Pinnacle filed this appeal pursuant to K.S.A. 2021 Supp. 5-450(a)(1), which provides a right to appeal from the denial of a motion to compel arbitration. For the first time on appeal, Pinnacle argues that the Federal Arbitration Act preempts the Kansas Uniform Arbitration Act. In response, Dotson claims that Pinnacle failed to preserve this issue for appeal. Dotson accurately points out that Pinnacle failed to raise the federal preemption issue below. In addition, Dotson argues that Pinnacle has failed to comply with Kansas Supreme Court Rule 6.02(a)(5) (2022 Kan. S.Ct. R. at 35), which requires a party to explain why an issue presented for the first time on appeal is properly before our court. In a reply brief, Pinnacle asserted that the Federal Arbitration Act was "sufficiently discussed" below, but it fails to support this assertion by pointing to any argument that it made in support of federal preemption at the district court level. Pinnacle claimed that Rule 6.02(a)(5)-which allows appellate courts to consider certain issues of law for the first time on appeal-was not implicated. However, in the alternative, Pinnacle claimed that this court could address the federal preemption issue on appeal because it is a matter of law.

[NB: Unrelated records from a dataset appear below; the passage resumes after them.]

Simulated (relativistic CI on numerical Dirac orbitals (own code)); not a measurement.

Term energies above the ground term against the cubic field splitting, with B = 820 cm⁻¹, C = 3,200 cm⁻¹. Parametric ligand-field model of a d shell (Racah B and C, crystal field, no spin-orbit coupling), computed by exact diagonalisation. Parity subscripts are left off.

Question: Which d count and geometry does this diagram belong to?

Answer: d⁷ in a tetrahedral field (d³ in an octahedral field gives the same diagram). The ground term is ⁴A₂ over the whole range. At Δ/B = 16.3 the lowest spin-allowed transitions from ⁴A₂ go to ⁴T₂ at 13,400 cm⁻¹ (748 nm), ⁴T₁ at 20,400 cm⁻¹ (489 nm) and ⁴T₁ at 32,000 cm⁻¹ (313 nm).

A review of the record on appeal reveals that neither party presented the issue of federal preemption to the district court. Moreover, during the motion hearing, the district court stated: "And if we were operating under the [Federal Arbitration Act], which I don't believe we are, that would take us down a different path. So, I'm not going to go down that path since everybody's pointing to the Kansas Uniform Arbitration Act." The record also reveals that Pinnacle did not object to the district court's summation that the issue presented was whether the Kansas Uniform Arbitration Act applied. Furthermore, as discussed above, the district court did not mention the Federal Arbitration Act in its journal entry nor did it address the issue of federal preemption.

As discussed by the Kansas Supreme Court in State v. Johnson, 309 Kan. 992, 995, 441 P.3d 1036 (2019), the exceptions to the general rule that an issue should not be raised for the first time on appeal include: (1) the newly asserted issue involves only a question of law arising on proved or admitted facts and is finally determinative of the case; (2) the consideration of the issue is necessary to serve the ends of justice or to prevent the denial of fundamental rights; and (3) the judgment of the district court may be upheld on appeal despite its reliance on the wrong ground or having assigned a wrong reason for its decision. Under the circumstances presented in this case, we do not find that any of these exceptions are applicable. Moreover, even if an exception applies, the decision to review an unpreserved claim under an exception is left to our discretion, and we are under no obligation to consider an issue being raised for the first time on appeal. State v. Gray, 311 Kan. 164, Syl. ¶ 1, 459 P.3d 165 (2020).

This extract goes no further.